FIG. 3 illustrates a logic flow 300. The logic flow 300 may be representative of operation executed by processor 110 in executing instructions 122 to match a current RGB-D image to a key RGB-D image for localization, for example, as part of a SLAM algorithm.

Logic flow 300 can begin at block 310. At block 310 “receive a current RGB-D image” scene retrieval computing device 100 (e.g., as part of robotic system 200, or the like) can receive a current RGB-D image. For example, in executing instructions 122, processor 110 can receive indications of current RGB-D image 126. As another example, processor 110, in executing instructions 122, can receive data from RGB-D camera 240 comprising indications of current RGB-D image 126, including sending control signal(s) to RGB-D camera 240 to cause RGB-D camera 240 to capture an image.

Continuing top block 320 “extract image descriptor from current RGB-D image” scene retrieval computing device 100 can extract image descriptor from current RGB-D image 126. For example, in executing instructions 122 processor 110 can extract image features, or image descriptors, from current RGB-D image 126. This is described in greater detail below. However, in general, image descriptors can be extracted from the FCWB of the CNN 124.

Continuing to block 330 “identify key RGB-D image based in part on image descriptors extracted from current RGB-D image” computing device 100 can identify a one of the key RGB-D images 128 based on image descriptors extracted from current RGB-D image 126. For example, in executing instructions 122 processor 110 can match image descriptors extracted from current RGB-D image 126 with image descriptors from key RGB-D images 128 to identify a one (or ones) of the key RGB-D images 128. As a specific example, processor 110 in executing instructions 122 can match extracted features from current RGB-D image 126 with a one (or ones) of the key RGB-D image 128 based on an Oriented FAST and Rotated BRIEF (ORB) feature matching process.

Continuing to block 340 “identify a location based in part on the identified key RGB-D image” computing device 100 can identify a location based on the identified key RGB-D image. For example, in executing instructions 122 processor 110 can determine a location associated with the key RGB-D image 128 identified during block 330.
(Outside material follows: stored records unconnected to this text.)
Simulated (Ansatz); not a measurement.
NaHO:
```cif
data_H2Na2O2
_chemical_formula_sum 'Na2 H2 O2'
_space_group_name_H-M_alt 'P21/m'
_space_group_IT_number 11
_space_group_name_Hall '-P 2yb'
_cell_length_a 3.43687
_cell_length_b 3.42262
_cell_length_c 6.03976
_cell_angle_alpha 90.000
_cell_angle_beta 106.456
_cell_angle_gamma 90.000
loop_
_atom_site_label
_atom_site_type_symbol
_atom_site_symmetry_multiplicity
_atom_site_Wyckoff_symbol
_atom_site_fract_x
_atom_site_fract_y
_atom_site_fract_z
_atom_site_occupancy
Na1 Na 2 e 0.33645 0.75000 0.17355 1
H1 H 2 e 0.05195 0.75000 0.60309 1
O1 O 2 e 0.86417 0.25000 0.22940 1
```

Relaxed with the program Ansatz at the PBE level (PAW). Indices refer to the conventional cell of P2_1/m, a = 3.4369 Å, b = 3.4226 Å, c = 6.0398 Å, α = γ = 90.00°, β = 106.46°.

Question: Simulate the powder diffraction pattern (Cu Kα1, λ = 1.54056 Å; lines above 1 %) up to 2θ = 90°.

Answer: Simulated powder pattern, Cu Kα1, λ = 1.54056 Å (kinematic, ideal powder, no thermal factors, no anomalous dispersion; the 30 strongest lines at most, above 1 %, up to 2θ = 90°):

FIG. 4 illustrates an example CNN 400 including a processing block (e.g., a FCWB, or the like) while FIG. 5 illustrates an example processing block 500 (e.g., FCWB 500). It is noted, that the processing block 500 is referred to herein as a FCWB. However, examples are not limited in this context. FIGS. 4-5 along with CNN 400 and FCWB are described in parallel. Architecture of CNN 124 of device 100 and system 200 can be based on CNN 300 illustrated and described in this figure. In general, a CNN consists of convolutional and subsampling layers, and may also include fully connected layers. CNN 400 includes convolutional layers 410. The input to the convolutional layers 410 is an image comprising indications of both color and depth. For example, input data 401 is depicted, which can comprise an RGB-D image, such as, current RGB-D image 126, or ones of key RGB-D images 128. For purposes of explanation, input data 401 can be an Xx Y x R image where X and Y are the dimensions of the image data 401 (e.g., heights and width in pixels, or the like) and R is the number of channels. For example, for an RGB image, there are 3 channels, one each for the red, green, and blue pixel color data. Likewise, the present disclosure includes at least one channel for depth. However, often, depth can be provided with more than one channel, such as, for example, 3 channels. More specifically, R can be 6 where there are 3 channels for the RGB data and 3 channels for the HHA depth data. As a specific example, a single depth channel can be encoded to a 3-channel HHA representation (horizontal disparity, height above ground, and the angle of the local surface normal with the inferred gravity direction) as inputs. A benefit to such an encoding is that the HHA encoding carries more geometry cues than the original depth map (e.g., surface normal and height) and it provides symmetry between the color channels and the depth channels.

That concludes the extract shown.